DA: I'm trying to take the perspective here of a pentester who is hearing this list of qualities and maybe has identified two or three where they know that they fall short. What would you prescribe as a self-study program for improving along these important metrics?
Lawrence: I think a lot of people focus on their technical skills, so I would look at your soft skills and think about how those can compliment your technical abilities. Really, there's a lot of things that you can do to work on those kinds of skills. Some organizations, a lot of large organizations sometimes, have internal courses. For example, the big four, they have tons and tons of courses that you can go on for your soft skills and client management skills. I think thinking about your priorities as well and organizing yourself, so looking at time management, that's very important. Lots of times you have overlap between jobs and you have to do multiple things at once and very very quickly. Managing your time is something that kind of comes with experience.
In terms of technical, you know, getting to the next level, I'd say attending conferences, attending events like, for example, DEF CON have different chapters around the world that they have meet ups. For example, in London, we have DC4420 that meets up once a month on a Tuesday. Attending those kinds of things and reading blogs and taking responsibility for your own learning as much as the organization that you work within as well. A lot of independent ... Seek the knowledge and think of yourself as a brand and build your own capabilities in that way.
DA: Interesting. In terms of making those capabilities know, should you have a website? Should you just rely on your CV or your resume? How do you recommend people do that?
Lawrence: I think, definitely, self-promotion is definitely a way to boost your own personal coverage within the community. Becoming well known is very very important. Big names always attract big salaries and big roles within companies. Certainly, a blog is a great way to promote what you know and even rationalize your own ideas. Sometimes it really helps you organize your thoughts around different subject areas and get some really good ideas. Then, other people will learn from it and word will spread. That coupled with submitting to CFPs for conferences and speaking at conferences, those kinds of places are really good for spreading your own ideas. Also, writing your own code and producing things and sharing them with people as well. I'd say a lot of it is community orientated. Definitely being active in that community boost your own personal visibility within the market as well.

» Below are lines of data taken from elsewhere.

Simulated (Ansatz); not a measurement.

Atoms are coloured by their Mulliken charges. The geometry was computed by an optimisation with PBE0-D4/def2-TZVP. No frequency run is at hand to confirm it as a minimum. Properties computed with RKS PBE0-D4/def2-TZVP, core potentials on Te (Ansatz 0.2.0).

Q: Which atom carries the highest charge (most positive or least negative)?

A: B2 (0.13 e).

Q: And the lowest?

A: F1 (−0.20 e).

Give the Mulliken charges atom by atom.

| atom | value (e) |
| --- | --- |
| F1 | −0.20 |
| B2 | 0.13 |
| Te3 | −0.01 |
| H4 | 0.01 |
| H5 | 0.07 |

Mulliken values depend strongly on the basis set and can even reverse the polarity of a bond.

DA: Back to the perspective of the firm or the company, what sort of qualities make for a really high performing team?
Lawrence: Really, I guess it's a good coverage of skill sets in different areas. What clients want is they don't want to go to twelve providers or create an RFP for every single requirement that they have. Having good coverage of skill sets and being able to say yes to your clients is a big strength. Any kind of niche skills that you can have, or capabilities, those are great. You get [inaudible 00:11:42] jobs, embedded systems, IOT is a very kind of buzzy area at the moment. Having the ability to test those different kinds of areas is very important. Typically, most people are classified as network or infrastructure penetration testing and web app testing, and that will be the core of what they do. Having these additional skills is definitely what's attractive for clients and makes for interesting work for the people who work within those companies as well.
DA: Interesting. In terms of ... Again, from the company perspective, what role does company culture play in serving clients and retaining talent.
Lawrence: I think the role that company culture plays is huge. Definitely defining your internal culture and growing that and, certainly, alluding to it in a mission statement and delivering on your core values is a really important thing for penetration testers and for anyone in that kind of technical market. I think getting buy-in, as well, to your vision and the direction that you're going in and it not being too corporate focused, at least in what's passed down to teams, is quite important. I think you need to look at how knowledge sharing is done. Look at how people view the company internally and the benefits that you give them in their role, whether you're very flexible around working conditions or times that they can work, flexible time, flexible location. A lot of testers a lot of the time like to work from home and enjoy that flexibility. I think that all adds to the internal culture but I would say culture is definitely on my top of my list towards creating that kind of environment in which people want to work. It's a tester's market, there's a skills deficit overall, really good people are quite hard to find, so you want to retain them. You do that by creating a good culture.
DA: Have you ever seen any sort of contradiction between serving the client and serving the employees? Does that ever happen or is that not a problem?
Lawrence: There's always issues between serving the client, what the client wants, what we can do, and what people think is fair internally, as well. I think that a lot of penetration testers in particular are predisposed to be anti-capitalist or anti-authoritarian in their approach. It's difficult to manage that agenda alongside a corporate agenda and making money. It's obvious that clients are the most important things to businesses, they provide the cash and make it churn. I think, often, that you get scenarios where by clients don't necessarily ask for things that make sense in the context of what a tester is going to be doing and they find it difficult to understand. Sometimes you need to reconcile the expectations of what a client wants and what a tester is willing to do or thinks they should do. You sometimes get instances where clients are resistant to changing things or they don't understand the full implications of these kinds of things, so it's just aligning those kind of expectations between the delivery teams and the clients as well. It's always a challenge.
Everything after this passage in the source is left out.